Back in November 2011, I successfully participated in National Novel Writing Month (NaNoWriMo), and since I’ve recently been getting back into the writing vibe again (meaning that I’ve finally overcome the fiction writers block that followed on from last November’s crazy 50,000 word marathon), I thought that this was an excellent time to take part in Camp NaNoWriMo.
The novel that I’m intending to work on for this new challenge is actually one that I’ve already started (cheating I know), but to be fair, I’ve only written the Prologue so far, and that doesn’t count….right??

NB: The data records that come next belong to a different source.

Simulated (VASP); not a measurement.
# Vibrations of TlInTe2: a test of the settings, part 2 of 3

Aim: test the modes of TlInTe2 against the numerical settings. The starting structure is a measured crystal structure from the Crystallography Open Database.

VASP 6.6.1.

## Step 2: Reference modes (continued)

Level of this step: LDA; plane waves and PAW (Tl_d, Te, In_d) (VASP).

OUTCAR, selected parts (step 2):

Typically, when I did NaNoWriMo last November, I didn’t get off to a great start, because I had my birthday weekend right at the beginning of the month, so I quickly go behind on the writing and only at the very last minute (almost literally) did I manage to catch up with myself. For Camp NaNoWriMo, I’m going to be away for a large portion of the second week, as well as the following weekend, which is at least seven days when I’m not going to be able to write to full capacity. Five of those days, I will have the laptop, but I probably won’t be able to reach a high target. So, yeah, as you can imagine this is going to be a good challenge.
But, even though I remember last November being incredibly stressful at times, at least it got me writing and my novel managed to progress much further than I could have imagined, so I have strong hopes for this one.
The only difference this time is that I’m not going to be doing it for charity. I think that I’ll save the charity ones for the November challenge.
I’m starting to ponder how much preparation I should do for this novel, because I did quite a lot for last November, and to be perfectly blunt, most of it just confused me, and I ended up ignoring it, because I think that sometimes it’s good to have a more rough idea of where something is going, and from there just to allow things to flow naturally. If it doesn’t work, well that can be changed at a later date. It’s better to get something down, than to just stop because of limitations caused by a die-hard plan.